As an administrator of a language school that has a required teaching methodology (a version of the direct method), I have often felt frustrated and constrained by the method’s “ten principles” (which the school has enshrined as its guiding light) and what many teachers and I consider to be inflexibility in this approach to language instruction. This is why I strongly support Nicholson and Adams’ (2003) assertion that “it is every teacher’s prerogative to take an independent view as long as it emerges from ‘informed teaching and critical appraisal'” (citing Kumaravadivelu 1994).
I believe one way that we can help our students find and enter the “third space” advocated by culturally responsive pedagogical approaches is by adopting a flexible, tolerant and open-minded approach to teaching–by accepting that there is no methodological “magic bullet” that will solve all of our pedagogical problems and by putting that acceptance into practice by refusing to adhere to inflexible teaching “rules” that we suspect may be doing more harm than good (one example that quickly jumps to mind is the aforementioned method’s absolute prohibition against the use of translation in the classroom; “students will eventually figure it out,” we are promised…). As Nicholson and Adams argue, flexibility is an absolute requirement for allowing students to enter the “third space” where they can be comfortable and free to explore language learning in their own way. One way of assuring that we will slam the door to the third space in our students’ faces is to blindly follow methodological rules and principles without any consideration of how those rules and principles may negatively affect our students’ classroom experiences (or even hurt their feelings, in some cases), especially when they strip all true agency away from the learner. I have seen too many teachers adhere to the letter of the law, as it were–carefully following all of the prescribed methodological steps, lesson plans and learning activities, doing exactly what they have been trained to do–even when students were reacting negatively (or just not reacting at all), and then wondering with a discouraged perplexity what could have possibly gone wrong.

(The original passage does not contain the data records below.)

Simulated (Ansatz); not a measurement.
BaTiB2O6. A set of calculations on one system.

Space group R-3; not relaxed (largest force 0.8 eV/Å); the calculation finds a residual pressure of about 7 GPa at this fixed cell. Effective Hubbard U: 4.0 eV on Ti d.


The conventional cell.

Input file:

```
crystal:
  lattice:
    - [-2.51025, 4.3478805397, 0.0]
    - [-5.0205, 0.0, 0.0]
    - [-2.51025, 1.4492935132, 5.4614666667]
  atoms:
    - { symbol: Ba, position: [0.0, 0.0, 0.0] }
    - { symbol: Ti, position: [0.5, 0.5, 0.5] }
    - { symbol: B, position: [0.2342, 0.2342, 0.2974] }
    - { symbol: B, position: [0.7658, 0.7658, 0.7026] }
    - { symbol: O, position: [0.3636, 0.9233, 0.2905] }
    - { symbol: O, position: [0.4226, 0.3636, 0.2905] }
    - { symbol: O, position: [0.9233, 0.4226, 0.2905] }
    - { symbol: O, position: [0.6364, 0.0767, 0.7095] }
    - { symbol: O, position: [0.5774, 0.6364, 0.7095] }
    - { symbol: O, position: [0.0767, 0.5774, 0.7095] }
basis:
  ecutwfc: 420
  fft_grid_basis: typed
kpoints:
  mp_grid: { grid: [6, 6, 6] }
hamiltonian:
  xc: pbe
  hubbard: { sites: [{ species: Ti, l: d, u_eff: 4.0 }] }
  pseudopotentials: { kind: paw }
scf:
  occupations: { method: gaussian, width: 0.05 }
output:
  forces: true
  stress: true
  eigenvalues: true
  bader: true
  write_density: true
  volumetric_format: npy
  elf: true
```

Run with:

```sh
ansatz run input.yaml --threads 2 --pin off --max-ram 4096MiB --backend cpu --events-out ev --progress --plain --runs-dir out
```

While these sorts of inflexible methodologies might have been, in their day, an improvement on earlier, even less flexible methods (like the old audio-lingual method, which I suffered through during three years of high school French), I still yearn for that day when the “post-method condition” advocated by Nicholson, Adams and Kumaravadivelu reaches the hinterlands of language schools that tenaciously adhere to a methodology whose expiration date has long since passed. So, what I believe that teachers can best do to help students find their own “third space,” at least in teaching contexts like mine in which we labor with methodological millstones around our necks, is to fight a guerilla war against those methods (at least the ones with capital M’s in their name) in the classroom. We must have the courage to do what we believe is right (such as allowing students to learn in the way that best suits them, granting them the freedom to refuse to participate in activities they find troublesome, having the sensibility not to force grown adults to run around the classroom pointing at pictures of count nouns that rhyme with “joy”), even if it violates two or three of those enshrined methodological principles that we’ve been so carefully taught (or indoctrinated?) to uphold.